New Delhi: The Reserve Bank of India (RBI) has delivered steady rate cuts but micro, small and medium enterprises (MSMEs) still complain of banks not passing on the benefits of lower lending rates.
"There is still no change on the ground. The prime lending rates (PLRs) which the banks are charging are the same at around 10 per cent," said Animesh Saxena, President of Federation of Indian Micro Small & Medium Enterprises (FISME).
The RBI has been continuously cutting the repo rate to make loans cheaper for corporates and consumers but commercial banks have generally been reluctant in effecting a commensurate cut in interest rate for customers.
On expected lines, the RBI on Friday cut the repo rate by 25 basis points to 5.15 per cent from 5.40 per cent. This is the fifth straight cut in lending rate taking the cumulative interest rate reduction to 135 basis points since February this year.
Saxena said that banks appear to be improving their bottom-line and not passing on the benefits to the consumers.

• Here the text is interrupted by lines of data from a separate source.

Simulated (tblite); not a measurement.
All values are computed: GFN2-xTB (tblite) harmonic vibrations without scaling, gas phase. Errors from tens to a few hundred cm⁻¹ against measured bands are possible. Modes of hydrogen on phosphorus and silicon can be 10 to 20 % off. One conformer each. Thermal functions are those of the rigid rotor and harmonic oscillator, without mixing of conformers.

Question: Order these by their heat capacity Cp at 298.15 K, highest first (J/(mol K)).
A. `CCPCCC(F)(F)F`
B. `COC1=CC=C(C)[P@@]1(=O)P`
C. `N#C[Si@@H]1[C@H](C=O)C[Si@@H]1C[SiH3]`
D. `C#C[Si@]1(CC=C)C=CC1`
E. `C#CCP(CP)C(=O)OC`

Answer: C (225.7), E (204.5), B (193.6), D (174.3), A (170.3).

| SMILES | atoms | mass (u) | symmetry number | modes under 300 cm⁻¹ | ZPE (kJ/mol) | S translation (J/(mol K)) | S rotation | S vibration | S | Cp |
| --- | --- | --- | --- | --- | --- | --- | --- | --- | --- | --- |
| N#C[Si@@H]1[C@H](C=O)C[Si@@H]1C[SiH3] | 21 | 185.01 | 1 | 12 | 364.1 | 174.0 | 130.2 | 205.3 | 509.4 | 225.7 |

"They are expected to reduce interest rates in the festive season for automobile and other personal loan category. We have not seen them cutting the rates for MSMEs or the industry at least in the last three months," the trade body chief said.
Complementing the government's fiscal measures, the RBI has reduced lending rates to push growth and investment in the country.
Despite government push to prop up the MSME sector byoffering them adequate credit, loan growth for this crucial segment of the economy has been tepid.
Official data shows PSU banks have been cautious in lending to MSMEs with total credit outstanding to the sector growing at just 7.38 per cent to Rs 8.81 lakh crore in the three-year period ending March, 2019.
Chandrakant Salunkhe, Founder and President, SME Chamber of India said that banks are not passing on the benefits of lower repo rate and it was a serious matter of concern.
"The government should intervene in this matter. Banks seem to be focussed only on home loans," Salunkhe said.